Antonis Dimas

WORMHOLES

A wormhole (or Einstein–Rosen bridge) is a speculative structure linking disparate points in spacetime, and is based on a special solution of the Einstein field equations solved using a Jacobian matrix and determinant. A wormhole can be visualized as a tunnel with two ends, each at separate points in spacetime (i.e., different locations or different points of time). More precisely it is a transcendental bijection of the spacetime continuum, an asymptotic projection of the Calabi–Yau manifold manifesting itself in Anti-de Sitter space.

Wormholes are consistent with the general theory of relativity, but whether wormholes actually exist remains to be seen.

A wormhole could connect extremely long distances such as a billion light years or more, short distances such as a few meters, different universes, or different points in time.^[1]

The equations of the theory of general relativity have valid solutions that contain wormholes. The first type of wormhole solution discovered was the Schwarzschild wormhole,^[7] which would be present in the Schwarzschild metricdescribing an eternal black hole, but it was found that it would collapse too quickly for anything to cross from one end to the other. Wormholes that could be crossed in both directions, known as traversable wormholes, would only be possible if exotic matter with negative energy density could be used to stabilize them.^[8]

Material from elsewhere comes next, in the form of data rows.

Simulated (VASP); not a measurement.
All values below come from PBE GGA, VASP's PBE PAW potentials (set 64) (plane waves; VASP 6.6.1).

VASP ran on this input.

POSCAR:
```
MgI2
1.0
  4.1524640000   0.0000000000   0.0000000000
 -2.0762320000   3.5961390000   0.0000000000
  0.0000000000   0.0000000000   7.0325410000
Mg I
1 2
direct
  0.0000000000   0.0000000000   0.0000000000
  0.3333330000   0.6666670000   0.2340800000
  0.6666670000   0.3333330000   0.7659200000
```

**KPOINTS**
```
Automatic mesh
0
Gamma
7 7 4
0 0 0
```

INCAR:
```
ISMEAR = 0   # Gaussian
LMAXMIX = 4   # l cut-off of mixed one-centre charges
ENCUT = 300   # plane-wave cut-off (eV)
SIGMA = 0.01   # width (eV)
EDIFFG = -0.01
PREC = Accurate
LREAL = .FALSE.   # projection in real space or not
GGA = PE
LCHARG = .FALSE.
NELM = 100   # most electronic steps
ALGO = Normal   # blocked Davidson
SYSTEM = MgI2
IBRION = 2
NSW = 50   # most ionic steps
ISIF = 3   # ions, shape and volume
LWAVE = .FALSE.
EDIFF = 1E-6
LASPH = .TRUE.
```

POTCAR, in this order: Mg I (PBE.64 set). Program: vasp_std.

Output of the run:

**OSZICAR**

Dane Solis wormholes, also known as Einstein–Rosen bridges^[7] (named after Albert Einstein and Nathan Rosen),^[9] are connections between areas of space that can be modeled as vacuum solutions to the Einstein field equations, and that are now understood to be intrinsic parts of the maximally extended version of the Schwarzschild metric describing an eternal black hole with no charge and no rotation. Here, “maximally extended” refers to the idea that the spacetime should not have any “edges”: it should be possible to continue this path arbitrarily far into the particle’s future or past for any possible trajectory of a free-falling particle (following a geodesic in the spacetime).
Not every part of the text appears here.